Samdu Devi and her eight children who live in the village of Mahadev Nagar, Chirai drank straight from a naadi, or pond before their home received a bio-sand filter. Drinking unfiltered water caused stomach pains, headaches and other overall health issues for the family, Devi said
Further, the water tasted and smelled unpleasantly.
“Before, when she was drinking out of naadi, it smelled like they are drinking with sand with mud,” Samdu said through a translator.
However, after Samdu’s family received the filter, their health problems improved.
“They are having good quality of health, no headaches, joint pain or stomach pain,” Samdu said through a translator.
GRAVIS’ goal is to install bio-sand filters in conjunction with the each of the 6,635 taankas, or water storage units, and 588 beries, or percolated wells which it has constructed in rural India as of 2016.
On the topic of water conservation efforts, growing crops with the measly 4-12 inches of rain the Thar Desert receives annually is an obstacle for rural Indian farmers.

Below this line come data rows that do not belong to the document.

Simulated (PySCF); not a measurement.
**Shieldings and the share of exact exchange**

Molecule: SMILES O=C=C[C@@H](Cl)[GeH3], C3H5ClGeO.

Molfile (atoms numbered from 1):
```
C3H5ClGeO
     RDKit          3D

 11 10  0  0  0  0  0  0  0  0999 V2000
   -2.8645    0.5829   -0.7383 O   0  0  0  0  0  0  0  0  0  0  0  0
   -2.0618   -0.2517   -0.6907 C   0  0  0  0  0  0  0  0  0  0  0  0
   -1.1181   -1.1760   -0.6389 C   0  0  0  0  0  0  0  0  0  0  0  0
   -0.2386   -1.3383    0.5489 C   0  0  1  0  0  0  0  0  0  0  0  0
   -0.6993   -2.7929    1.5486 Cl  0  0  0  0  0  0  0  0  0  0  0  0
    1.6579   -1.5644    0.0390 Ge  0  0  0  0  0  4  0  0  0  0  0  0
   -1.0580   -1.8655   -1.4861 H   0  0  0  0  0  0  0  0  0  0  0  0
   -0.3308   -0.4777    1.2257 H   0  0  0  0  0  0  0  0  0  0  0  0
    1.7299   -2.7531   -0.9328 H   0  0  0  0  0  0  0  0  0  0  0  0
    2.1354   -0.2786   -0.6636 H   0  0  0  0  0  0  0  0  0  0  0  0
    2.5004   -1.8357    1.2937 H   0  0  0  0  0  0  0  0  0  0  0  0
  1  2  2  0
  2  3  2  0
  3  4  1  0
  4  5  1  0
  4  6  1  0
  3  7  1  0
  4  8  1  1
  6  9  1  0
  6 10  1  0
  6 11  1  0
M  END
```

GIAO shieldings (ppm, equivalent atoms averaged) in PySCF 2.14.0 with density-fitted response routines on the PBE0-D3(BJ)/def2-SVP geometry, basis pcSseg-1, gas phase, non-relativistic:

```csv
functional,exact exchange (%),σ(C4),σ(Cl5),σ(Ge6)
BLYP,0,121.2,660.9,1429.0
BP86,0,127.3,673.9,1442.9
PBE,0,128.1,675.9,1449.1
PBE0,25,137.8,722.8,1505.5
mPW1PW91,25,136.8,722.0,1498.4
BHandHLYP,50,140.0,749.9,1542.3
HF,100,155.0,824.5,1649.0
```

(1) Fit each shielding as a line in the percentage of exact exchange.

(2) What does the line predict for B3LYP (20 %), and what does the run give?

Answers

For example, in the village Chandaliya, the limited rainfall makes it difficult to grow healthy food such as fruits and vegetables. This poses a challenge for people like Arjun Singh, a farmer and father of two young children.
“It is compulsory to have nutritious food especially for the children,” Singh said through a translator.
In an effort to help Singh provide his with children the nutrients they need, GRAVIS created a garden of fruits and vegetables that can survive on limited rainfall such as pomegranate, lemon and gunda on his property.
“If they (the children) are having nutritious food and a balanced diet, they can improve their immune system,” said Singh through a translator.
From providing toilets to improving water quality to ensuring families receive adequate nutrition, GRAVIS celebrates the role water plays in the lives of rural Indians on March 22 and every day of the year.